The use of digital visualization in public participation processes have been suggested as a way to overcome known barriers to participation in planning processes and public participation. While the latest developments with virtual reality headsets (VR) have been popularized since the mid 2010’s, its use in planning and amongst landscape architects remains low, even though its use has been thought to be advantageous within certain aspects.
This study explores the viability of VR in public participation processes regarding evaluation of landscape designs by participants. To evaluate the effects of VR in public participation processes, the study combines a case study site with a research experiment, comprising of a quantitative survey and a qualitative group interview. Here, the experiment utilized a control and experimental group to evaluate the effects of VR on landscape preferences. The study also explores changes in landscape preference when vegetation density change.
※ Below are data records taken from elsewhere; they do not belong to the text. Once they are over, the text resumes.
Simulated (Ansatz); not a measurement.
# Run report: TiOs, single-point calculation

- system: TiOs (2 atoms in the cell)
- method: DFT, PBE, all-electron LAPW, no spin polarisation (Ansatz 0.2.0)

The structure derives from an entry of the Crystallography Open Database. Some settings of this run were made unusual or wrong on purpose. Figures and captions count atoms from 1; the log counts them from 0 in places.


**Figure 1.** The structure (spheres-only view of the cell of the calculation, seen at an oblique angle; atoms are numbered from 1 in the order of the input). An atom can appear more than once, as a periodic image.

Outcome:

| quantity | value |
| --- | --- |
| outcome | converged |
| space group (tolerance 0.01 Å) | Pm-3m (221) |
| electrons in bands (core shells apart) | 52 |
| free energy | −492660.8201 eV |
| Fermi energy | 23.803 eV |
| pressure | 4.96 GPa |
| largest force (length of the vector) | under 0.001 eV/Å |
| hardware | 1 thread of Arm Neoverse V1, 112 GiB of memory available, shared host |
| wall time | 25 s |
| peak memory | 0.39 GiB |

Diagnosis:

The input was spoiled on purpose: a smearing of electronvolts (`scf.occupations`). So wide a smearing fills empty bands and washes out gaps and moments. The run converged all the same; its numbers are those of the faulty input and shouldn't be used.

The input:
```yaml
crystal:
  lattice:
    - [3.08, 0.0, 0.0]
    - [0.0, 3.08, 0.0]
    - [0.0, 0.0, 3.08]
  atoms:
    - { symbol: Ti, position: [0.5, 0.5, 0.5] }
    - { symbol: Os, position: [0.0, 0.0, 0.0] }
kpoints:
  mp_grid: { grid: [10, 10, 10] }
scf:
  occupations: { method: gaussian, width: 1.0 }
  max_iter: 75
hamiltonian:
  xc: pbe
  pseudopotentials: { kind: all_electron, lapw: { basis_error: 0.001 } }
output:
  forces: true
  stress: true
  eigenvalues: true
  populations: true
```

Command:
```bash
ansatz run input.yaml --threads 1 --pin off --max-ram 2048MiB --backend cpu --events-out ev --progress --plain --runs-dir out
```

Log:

The experiment was designed as to simulate a public meeting, as this is a traditional way to present a project in current public participation processes. Results reveal that participants thought that VR was an effective tool for evaluating landscapes, where subjects particularly highlight that their experience was enjoyable and that the size and scale of the case study was better with VR than with traditional media. Feedback could also show that evaluation of compact spaces was better with the use of VR. However, participants also experienced technical problems and discomfort with the use of VR during the experiment. Findings also show the participants had an overall preference for medium dense vegetation. While this was statistically significant for the study, previous studies warn that students and professionals with spatial competence, as was tested in this study, might score differently than the rest of the population. Results should therefore be assessed with care.
A recommendation from the study is that the use of VR in public participation would be beneficial in small-scale events where proposed designs have high spatial complexity and were understanding of size and scale of vegetation is crucial for participants. Further studies should assess these findings by using a larger group of participants without spatial competence and should address the use of VR in public participation for real projects.